Heir puts couple in bind over estate

Request for advance on inheritance poses difficult questions

Your Money

October 30, 2005|By JANET KIDD STEWART | JANET KIDD STEWART,TRIBUNE MEDIA SERVICES

When the childless retired couple created a living trust to leave their estate to relatives and friends, they never dreamed one of the heirs would come looking for his money early.

But when an adult nephew did that, it raised a host of uncomfortable questions.

"Although we would like to help him with some of his financial problems, we were a little taken aback by his request," the Florida couple - who asked not to be named because of the sensitivity involved - wrote in a letter asking for advice on how to respond.

Would the other heirs resent such an advance, or ask for a share, too? And if they deplete substantial assets now, what happens if they need money in the future?

"The good news is that the couple isn't polarized," with one spouse wanting to give the money and the other unwilling, said Olivia Mellan, a Washington, D.C., psychotherapist and author of several books on money and relationships.

Such requests can sometimes be a blessing in disguise because they catch people a little uncertain about the strength of their own portfolio, said Paul Schervish, director of the Center on Wealth and Philanthropy at Boston College.

Take time to conservatively estimate future cash-flow needs and you'll have a better understanding of whether you can consider giving away the surplus before death, Schervish said.

The couple, in their 70s, said they have a detailed understanding of their finances and could comfortably afford to help out the nephew, though it would mean penalties from cashing in long-term investments.

But they couldn't bankroll all the heirs now, and that's where the problems would start, they fear. The nephew isn't in dire straits and doesn't have an addiction problem, but some extra cash could help wipe out his education and other loans and set him up nicely for the future.

"We worry that even if everyone said it was all right, eventually there may be bad feelings about it," the husband said.
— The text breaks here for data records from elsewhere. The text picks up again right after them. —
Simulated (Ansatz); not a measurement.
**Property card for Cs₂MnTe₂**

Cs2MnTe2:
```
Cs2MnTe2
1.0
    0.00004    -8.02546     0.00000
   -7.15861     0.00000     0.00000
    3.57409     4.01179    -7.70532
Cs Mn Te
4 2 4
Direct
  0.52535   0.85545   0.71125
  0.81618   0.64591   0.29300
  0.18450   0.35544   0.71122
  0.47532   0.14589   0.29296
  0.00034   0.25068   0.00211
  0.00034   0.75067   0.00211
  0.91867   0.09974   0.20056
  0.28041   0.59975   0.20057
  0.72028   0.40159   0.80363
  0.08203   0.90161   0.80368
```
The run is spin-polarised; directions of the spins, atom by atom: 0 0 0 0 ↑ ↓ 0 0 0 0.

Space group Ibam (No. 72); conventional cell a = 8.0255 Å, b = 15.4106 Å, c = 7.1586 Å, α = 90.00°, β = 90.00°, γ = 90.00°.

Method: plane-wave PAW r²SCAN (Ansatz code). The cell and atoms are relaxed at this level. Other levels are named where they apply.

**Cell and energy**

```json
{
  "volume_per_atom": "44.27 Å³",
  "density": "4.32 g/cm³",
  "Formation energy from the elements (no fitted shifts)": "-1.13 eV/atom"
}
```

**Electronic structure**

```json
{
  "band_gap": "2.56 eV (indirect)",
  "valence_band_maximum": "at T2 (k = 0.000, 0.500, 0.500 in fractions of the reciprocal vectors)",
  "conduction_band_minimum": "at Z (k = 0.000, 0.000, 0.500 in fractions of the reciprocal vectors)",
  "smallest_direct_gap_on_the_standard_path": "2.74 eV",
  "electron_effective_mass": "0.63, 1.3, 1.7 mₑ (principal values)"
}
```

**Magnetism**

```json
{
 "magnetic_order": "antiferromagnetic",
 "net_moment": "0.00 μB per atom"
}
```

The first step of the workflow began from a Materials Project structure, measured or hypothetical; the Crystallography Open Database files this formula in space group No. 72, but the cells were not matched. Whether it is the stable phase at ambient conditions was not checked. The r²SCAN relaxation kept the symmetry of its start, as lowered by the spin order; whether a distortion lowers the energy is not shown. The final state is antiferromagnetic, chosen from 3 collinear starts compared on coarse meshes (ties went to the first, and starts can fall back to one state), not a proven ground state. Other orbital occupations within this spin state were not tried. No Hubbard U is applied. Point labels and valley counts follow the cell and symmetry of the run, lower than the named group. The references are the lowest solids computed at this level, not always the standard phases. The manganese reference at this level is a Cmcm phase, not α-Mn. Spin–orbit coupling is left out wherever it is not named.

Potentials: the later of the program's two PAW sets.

What the couple needs most is to devise an exit strategy, said Mellan. They're at heart uncomfortable about giving the money away and seem to place a high priority on equality in their bequests.

"Of course, they could simply tell the nephew they don't have the money to give now because of their own planning needs and leave it at that," Mellan said. "Besides, if they say yes, then they'll have to tell everyone else this is happening, which could be humiliating for the nephew."

A final option could be to lend the nephew some money to help with his immediate needs, knowing that the risk is high that the money won't be returned.

"They could deduct that amount from his inheritance until it's paid back," Mellan said. "That way they could do it as a private loan and everyone doesn't need to know."

Could it create a slippery slope? Absolutely, Mellan said.

"They really need to just start talking about their feelings within the family," she said, and to learn to live with the knowledge that the money will affect every heir differently.

The couple has composed a long letter to their nephew explaining their fear that giving him the money now would cause family strife.

Writing the letter let them vent their shock at being asked and laid out their arguments for why they most likely will decline, the husband said.

But the couple plans to talk to their nephew face to face, editing the ideas in the letter down to their essence: We love you, but no.

Janet Kidd Stewart writes for Tribune Media Services.